Blackhawks walk away from Dylan Strome, Dominik Kubalik, Henrik Borgstrom, Brett Connolly

The Blackhawks’ player exodus continued with fervor Monday.

Forwards Dylan Strome and Dominik Kubalik did not receive qualifying offers before the deadline, as had long been expected, making them unrestricted free agents come Wednesday.

Of all of the Hawks’ potential restricted free agents, only forward Philipp Kurashev and defenseman Caleb Jones did receive qualifying offers. AHL forwards Andrei Altybarmakyan and Cam Morrison, defenseman Wyatt Kalynuk and goalie Cale Morris were not given qualifying offers.

Kurashev, still only 22, could potentially be deployed as a top-six winger on next year’s Hawks team, given the total lack of talent remaining up front. Jones, 25, will presumably stick around for another season with his far-more-famous brother, Seth.

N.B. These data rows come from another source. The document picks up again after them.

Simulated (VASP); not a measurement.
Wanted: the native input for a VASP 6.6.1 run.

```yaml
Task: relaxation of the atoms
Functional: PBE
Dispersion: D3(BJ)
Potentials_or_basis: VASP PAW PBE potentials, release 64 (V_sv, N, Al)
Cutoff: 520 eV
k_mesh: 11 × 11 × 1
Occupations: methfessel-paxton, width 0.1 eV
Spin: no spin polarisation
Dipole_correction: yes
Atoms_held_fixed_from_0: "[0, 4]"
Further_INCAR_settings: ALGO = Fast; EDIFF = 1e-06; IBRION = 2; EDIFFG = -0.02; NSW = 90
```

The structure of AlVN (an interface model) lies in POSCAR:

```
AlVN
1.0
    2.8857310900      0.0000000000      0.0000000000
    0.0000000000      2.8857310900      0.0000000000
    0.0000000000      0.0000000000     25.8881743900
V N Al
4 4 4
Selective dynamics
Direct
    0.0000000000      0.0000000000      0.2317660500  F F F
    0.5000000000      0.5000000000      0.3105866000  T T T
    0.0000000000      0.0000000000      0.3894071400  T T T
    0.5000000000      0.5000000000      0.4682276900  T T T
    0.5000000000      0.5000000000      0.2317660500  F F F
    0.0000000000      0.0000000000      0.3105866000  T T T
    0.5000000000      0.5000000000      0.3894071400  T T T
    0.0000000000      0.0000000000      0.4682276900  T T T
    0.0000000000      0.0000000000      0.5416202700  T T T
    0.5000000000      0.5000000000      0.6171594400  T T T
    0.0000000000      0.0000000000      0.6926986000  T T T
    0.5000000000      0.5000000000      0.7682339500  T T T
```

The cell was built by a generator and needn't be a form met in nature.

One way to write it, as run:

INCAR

Kalynuk showed some promise in his 2021 rookie season, but he is already 25 and the Hawks do have a number of other defensive prospects similar to him. Altybarmakyan, a 2017 third-round pick, had been moderately productive in his two AHL seasons. Morrison and Morris were never relevant from an NHL perspective.

The Hawks not qualifying Strome and Kubalik will be the Monday decision analyzed the most for the longest time, though.

Both players are younger than 27 and can be very impactful scorers when playing well. The Hawks did try to trade them for assets at both the deadline and draft, but nothing ever materialized. General manager Kyle Davidson’s unwillingness to even consider bringing either of them back, however, is a clear sign that tanking is the No. 1 goal for next season.

Meanwhile on Monday, the Hawks also began buyouts for forwards Henrik Borgstrom and Brett Connolly.

Those moves continue Davidson’s rapid shift away from ex-GM Stan Bowman’s reclamation projects and waive a white flag on Bowman’s ill-advised 2021 trade that acquired Borgstrom and Riley Stillman from the Panthers in exchange for Lucas Carlsson, Lucas Wallmark and taking Connolly’s contract.

But Borgstrom, the centerpiece, never did much of anything with the Hawks, tallying just seven points in 52 games. The Hawks could’ve buried his contract in the AHL next season to eliminate the cap hit, but instead wanted him gone altogether.

Borgstrom’s buyout will inflict the Hawks an $83,000 cap hit in 2022-23 and $183,000 cap hit in 2023-24. Connolly’s buyout will give the Hawks a $1.17 million cap hit each of the two seasons.